The Public Issue Assignment
The public issue paper assignment is bounded by the following constraints:
- First, the audience must not be an expert or specialist audience. It may
be a general-public audience; it may be shareholders of a company; it may
be a congressional or county hearing audience; it may be a consensus seeking
group composed of people representing various constituencies, or it may be
some other public audience, but you should talk to the teacher to see if the
propose audience fits this constraint.
- Second, the audience must contain at least someone who constitutes a "rhetorical
audience" in Bitzer's terminology. Remember, a rhetorical audience is someone
who has power or authority to do something you want done.
- Third, the paper has to be embedded in a believable rhetorical situation.
You may satisfy this requirement by speaking into a present rhetorical situation,
as long as you describe the present situation in such a way as to show that
a rhetorical exigence exists. You may also construct a hypothetical situation,
describing the exigence, in such a way as to show that you have a real rhetorical
situation in mind. The exigence, in either case, must be described in terms
of its historical circumstances (existing conditions in nature or culture)

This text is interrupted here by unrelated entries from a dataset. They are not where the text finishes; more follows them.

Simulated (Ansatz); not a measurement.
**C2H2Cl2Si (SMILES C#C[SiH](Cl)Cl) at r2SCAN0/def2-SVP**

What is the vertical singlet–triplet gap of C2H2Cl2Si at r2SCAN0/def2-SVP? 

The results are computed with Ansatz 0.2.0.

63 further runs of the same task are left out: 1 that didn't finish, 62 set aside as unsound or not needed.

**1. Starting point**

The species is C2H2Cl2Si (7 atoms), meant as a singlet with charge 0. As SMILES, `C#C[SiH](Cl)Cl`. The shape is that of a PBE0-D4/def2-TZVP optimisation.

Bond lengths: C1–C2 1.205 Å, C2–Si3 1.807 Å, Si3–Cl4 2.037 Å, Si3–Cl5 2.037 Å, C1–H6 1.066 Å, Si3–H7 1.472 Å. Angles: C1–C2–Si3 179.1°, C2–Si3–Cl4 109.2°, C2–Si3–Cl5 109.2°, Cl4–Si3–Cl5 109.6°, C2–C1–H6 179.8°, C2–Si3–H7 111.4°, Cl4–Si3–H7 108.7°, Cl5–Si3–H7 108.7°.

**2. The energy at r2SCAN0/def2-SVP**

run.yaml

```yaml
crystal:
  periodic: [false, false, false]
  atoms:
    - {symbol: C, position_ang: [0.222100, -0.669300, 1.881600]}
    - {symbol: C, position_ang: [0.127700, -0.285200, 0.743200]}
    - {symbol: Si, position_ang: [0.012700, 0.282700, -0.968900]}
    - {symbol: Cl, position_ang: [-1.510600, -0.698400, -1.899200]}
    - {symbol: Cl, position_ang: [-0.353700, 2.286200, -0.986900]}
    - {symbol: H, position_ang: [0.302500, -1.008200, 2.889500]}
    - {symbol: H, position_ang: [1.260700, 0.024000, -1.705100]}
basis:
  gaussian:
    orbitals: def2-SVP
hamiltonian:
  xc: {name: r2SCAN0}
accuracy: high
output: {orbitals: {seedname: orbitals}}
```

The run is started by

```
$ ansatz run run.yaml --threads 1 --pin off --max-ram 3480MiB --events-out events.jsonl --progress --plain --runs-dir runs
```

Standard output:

and dialogic circumstances (previous discourse on the subject that has prompted
this response and anticipated responses). Remember, rhetoric is a response
to a situation.
- Fourth, the paper must be an identifiable genre, such as a position paper,
a feasibility report, a public relations campaign, a persuasive speech, a
compromise offer. The genre has to be appropriate to the rhetorical situation.
Remember a genre is a typified response to a recurrent situation, so this
must be a kind of response that one would expect to arise from the situation.
- Fifth, the paper must be about a current public issue, and the point(s)
of contention must be clearly articulated.
- Sixth, the paper must use effective reasoning (logos), must appeal in some
way to the audience's emotions (pathos), and must portray an image of good
morals, good will, and good sense (ethos).
- Seventh, it must weave the voices of others into the argument, including
voices from both (or several) sides of the controversy, and these voices must
be clearly documented in either APA format or MLA format.
- Eighth, the paper must incorporate visual elements as well as verbal elements.
These elements may be pictures, charts, graphs, or tables.
- Ninth, the paper must be 6-8 pages long (double-spaced text-adjust for visual
elements so that a paper with many visual elements should be longer than one
with fewer).
- Tenth, the paper must be persuasive in one of the following ways. It can
be polemic, arguing strongly for one side while rebutting opposition (this
does not necessarily mean that the paper has to be belligerent). It can be
evaluative, weighing a couple options, comparing them against a set of criteria,
and offering recommendations. It can be consensus building, following a Rogerian
pattern, in which both sides are described positively and a compromise mutually
beneficial to both sides is offered.